Although theory exists to describe the spin coat process rheologically,<sup>12,13</sup> in practical terms the variation of photoresist thickness and uniformity with the process parameters are determined experimentally. The photoresist spin speed curve (Figure 1.14b) is an

essential tool for setting the spin speed to obtain the desired resist thickness. As mentioned above, the final resist thickness varies as one over the square root of the spin speed ( $\omega$ ) and is roughly proportional to the liquid photoresist viscosity ( $\nu$ ) to the 0.4–0.6 power:

thickness 
$$\propto \frac{v^{0.4}}{\omega^{0.5}}$$
 (1.4)

For a given desired resist thickness, the appropriate spin speed is chosen according to the spin curve. However, there is a limited range of acceptable spin speeds. Speeds less than 1000 rpm are harder to control and do not produce uniform films. If the spin speed is too high, turbulent airflow at the edge of the wafer will limit uniformity. The onset of turbulence depends on the Reynolds number Re, which for a rotating disk is

$$Re = \frac{\omega r^2}{v_{air}} \tag{1.5}$$

where *r* is the wafer radius,  $\nu_{air}$  is the kinematic viscosity of air (about  $1.56 \times 10^{-5}$  m<sup>2</sup>/s at standard conditions). The onset of turbulence begins for Reynolds numbers of about 300 000.<sup>14,15</sup> Instabilities in the flow, in the form of spiral vortices, can occur at Reynolds numbers as low as 100 000 without careful design of the spin coat chamber. [Note that sometimes the square root of the expression (1.5) is used as the Reynolds number, so that the threshold for turbulence is 550.] For a 300-mm wafer, this means the maximum spin speed is on the order of 2000 rpm. If the desired resist thickness cannot be obtained over the acceptable range of spin speeds, a different viscosity resist formulation can be chosen. Typical resist viscosities range from 5 to 35 cSt (1 Stoke = 1 cm<sup>2</sup>/s). As a point of reference, water has a viscosity of about 1 cSt at room temperature.

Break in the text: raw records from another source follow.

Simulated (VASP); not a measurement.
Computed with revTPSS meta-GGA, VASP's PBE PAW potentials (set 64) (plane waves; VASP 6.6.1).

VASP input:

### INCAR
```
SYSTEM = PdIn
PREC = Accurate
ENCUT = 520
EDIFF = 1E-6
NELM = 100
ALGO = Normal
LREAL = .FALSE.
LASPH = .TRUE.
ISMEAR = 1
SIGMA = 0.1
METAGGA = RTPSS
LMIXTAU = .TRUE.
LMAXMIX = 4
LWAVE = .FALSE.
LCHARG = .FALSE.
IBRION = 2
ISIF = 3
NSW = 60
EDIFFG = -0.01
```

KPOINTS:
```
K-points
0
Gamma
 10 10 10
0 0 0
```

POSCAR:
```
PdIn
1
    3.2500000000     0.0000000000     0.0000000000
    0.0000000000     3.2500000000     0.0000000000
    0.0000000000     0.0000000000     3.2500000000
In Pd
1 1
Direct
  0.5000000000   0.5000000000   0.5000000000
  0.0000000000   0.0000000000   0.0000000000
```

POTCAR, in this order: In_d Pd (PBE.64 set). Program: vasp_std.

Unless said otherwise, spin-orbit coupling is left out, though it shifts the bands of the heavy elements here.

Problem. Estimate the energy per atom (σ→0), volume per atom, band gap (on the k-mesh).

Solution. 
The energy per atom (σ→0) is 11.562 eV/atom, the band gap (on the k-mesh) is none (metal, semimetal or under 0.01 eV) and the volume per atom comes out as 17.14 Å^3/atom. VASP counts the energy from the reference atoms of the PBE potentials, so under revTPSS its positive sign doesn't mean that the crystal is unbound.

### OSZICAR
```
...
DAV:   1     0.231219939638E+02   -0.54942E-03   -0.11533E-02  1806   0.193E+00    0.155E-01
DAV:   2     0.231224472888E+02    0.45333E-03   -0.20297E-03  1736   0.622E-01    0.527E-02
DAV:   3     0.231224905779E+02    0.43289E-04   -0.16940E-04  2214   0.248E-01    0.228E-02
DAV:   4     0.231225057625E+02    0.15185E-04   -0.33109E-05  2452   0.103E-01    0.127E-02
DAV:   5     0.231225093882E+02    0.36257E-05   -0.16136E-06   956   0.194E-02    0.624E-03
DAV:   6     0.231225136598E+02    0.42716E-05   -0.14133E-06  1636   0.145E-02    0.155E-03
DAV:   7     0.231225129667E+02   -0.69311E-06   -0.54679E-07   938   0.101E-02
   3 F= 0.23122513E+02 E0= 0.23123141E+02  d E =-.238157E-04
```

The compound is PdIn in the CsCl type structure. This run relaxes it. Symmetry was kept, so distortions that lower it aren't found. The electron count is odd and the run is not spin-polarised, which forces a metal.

Unfortunately, the forces that give rise to uniform resist coatings also cause an unwanted side effect: edge beads. The fluid flow discussion above described a balance of the centrifugal and viscous forces acting on the resist over the full surface of the wafer. However, at the edge of the wafer, a third force becomes significant. Surface tension at the resist–air interface results in a force pointing inward perpendicular to the resist surface. Over most of the wafer, this force is pointing downward and thus does not impact the force balance of spinning plus friction. However, at the edge of the wafer, this force must point inward toward the center of the wafer (Figure 1.15). The extra force adding to the viscous force will stop the flow of resist sooner at the edge than over the central portion of the wafer,



*Figure 1.15* A balance of spin-coat forces at the wafer edge leads to the formation of a resist edge bead

resulting in an accumulation of resist at the edge. This accumulation is called an *edge bead*, which usually exists within the outer 1-2 mm of the wafer and can be 10-30 times thicker than the rest of the resist film.

The existence of an edge bead is detrimental to the cleanliness of subsequent wafer processing. Tools which grab the wafer by the edge will flake off the dried edge bead, resulting in very significant particulate contamination. Consequently, removal of the edge bead is required. Within the spin-coat chamber and immediately after the resist spin coating is complete, a stream of solvent (called an EBR, edge bead remover) is directed at the edge of the wafer while it slowly spins. Resist is dissolved off the edge and over the outer 1.5-2 mm of the wafer surface.

#### 1.3.3 Post-Apply Bake

After coating, the resulting resist film will contain between 20 and 40% solvent by weight. The post-apply bake (PAB) process, also called a softbake or a prebake, involves drying the photoresist after spin coat by removing most of this excess solvent. The main reason for reducing the solvent content is to stabilize the resist film. At room temperature, an unbaked photoresist film will lose solvent by evaporation, thus changing the properties of the film with time. By baking the resist, the majority of the solvent is removed and the film becomes stable at room temperature. There are four major effects of removing solvent from a photoresist film: (1) film thickness is reduced; (2) post-exposure bake and development properties are changed; (3) adhesion is improved; and (4) the film becomes less tacky and thus less susceptible to particulate contamination. Typical post-apply bake processes leave between 3 and 10% residual solvent in the resist film (depending on resist and solvent type, as well as bake conditions), sufficiently small to keep the film stable during subsequent lithographic processing.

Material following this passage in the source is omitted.